What is the point of a hackathon?

- Posted in Uncategorized - 2 comments

These days I am getting all these e-mails to join hackathons about certain topics. I wonder what the organisations that set up hackathons are actually hoping to achieve.

They are usually set up by government funded organisations (like MIC and VRT) and by big government funded companies (Proximus, Bpost)

I once participated in Apps for Ghent. I thought it was a nice idea, and I had fun building something quick in an afternoon. We made an app called Doctors in Ghent which, now that I think about it, is totally useless, because a directory of doctors should not be city specific, much less contained in an “app”.

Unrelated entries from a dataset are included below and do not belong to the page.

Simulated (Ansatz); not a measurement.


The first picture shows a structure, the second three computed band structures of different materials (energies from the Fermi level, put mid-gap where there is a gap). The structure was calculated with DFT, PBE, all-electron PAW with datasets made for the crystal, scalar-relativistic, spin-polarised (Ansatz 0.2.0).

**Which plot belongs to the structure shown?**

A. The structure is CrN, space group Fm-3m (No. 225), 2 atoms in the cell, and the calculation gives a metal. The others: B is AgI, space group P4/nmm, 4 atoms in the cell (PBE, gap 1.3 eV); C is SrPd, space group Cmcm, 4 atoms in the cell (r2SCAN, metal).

The event mostly showed how bad the public data was at that point. I think things have improved in recent years thanks to the efforts of some great people (thanks Bart and Pieter!)

But anyway, back to hackathons. Why would I go to a hackathon? The only reason I can think of is to meet new interesting people, but in that case, why don’t you just a) throw a party or b) host coding nights where people can meet and work together on meaningful projects?

The people at 10to1 used to do these coding nights and that was pretty cool.

What I dislike about hackathons is that they always seem to involve the same structure in which meaningful work is impossible: find a random group of people, brainstorm about an idea, and start coding it. In a single day.

Developing an idea into something meaningful takes months. Actually doing something real takes years. So why would you sit down and try to do something in a single day?

To me, a lot of this smells like organisations that don’t really know what to do with their (government) money, who have an internal brainstorm session about how to “innovate“ which leads to somebody coming up with a hackathon to “get people to innovate”.

I recognize that a lot of connections have been made through hackathons, startup weekends and even startup buses, but isn’t the innovation aspect of it a bit of a sham?

2 Comments

  • Pieter-Jan Pauwels says:

    I think the bubble that says ‘hackathons are innovative’ has bursted a long time ago. Same as the one assuming it ‘will provide us with a bunch of finished products’. If that indeed were true, every web-agency would go bankrupt instantly and Digipolis would be a shell company. So I do agree that good ideas take time, reflection, efforts and so on and that hackathons are no solution for that.

    But that doesn’t necessarily make hackathons irrelevant. Like Pieter Colpaert said on Twitter, Apps for Ghent transformed into something different. It’s a way for the City of Ghent to show the new data they have, to see what issues live amongst its citizen that they’re trying to solve with technology. To have a snapshot moment where the city hopes to inspire some citizens to continue to work with this data, be critical about the code quality or lack of certain data, let the city know what needs are still unfulfilled, etc… but in an engaging way. It’s citizen participation on a small scale which in my opinion is still a huge unexplored field.

  • Matthias says:

    Two comments

    (1) You are talking about a type of hackaton: the one who’s goals are either too vague, or are – worst and luckily only a minority – organised because of downright self-centric motives. When you receive an invite, you assume that the hackathon should be organised by an organisation rooted in a tech culture/community. When hackathons were a novel concept, this would generally hold true. Today, the concept of a hackathon is being repurposed by PR departments or organisations that are not necessarily strongly connected to tech. If you don’t already have a connection with a community of tinkerers, makers, developers,… chances are your hackathon will turn out to be nothing more then a sterile exercise.

    (2) When looking to a hackathon through the lens of utilitarianism, should you participate? In most cases: no. But people also partake in them because they feel challenged, want to meet new people, get out of their comfortzone, get exposed to new insights and experiences,… Or they just want to have Good Old Fun. That’s why you would participate to something like Apps for Ghent. Another great example is Ludum Dare (ludumdare.com) which challenges you to build an indie game in 2 days within a given theme. Its’ popularity is largely due to the community that has formed itself around the event.

    This blogpost shows imho an issue with the concept ‘hackathon’: as organisations try to organise them outside a tech context, the original idea gets tainted. Result: the very target audience of techies/hackers becomes even harder to reach.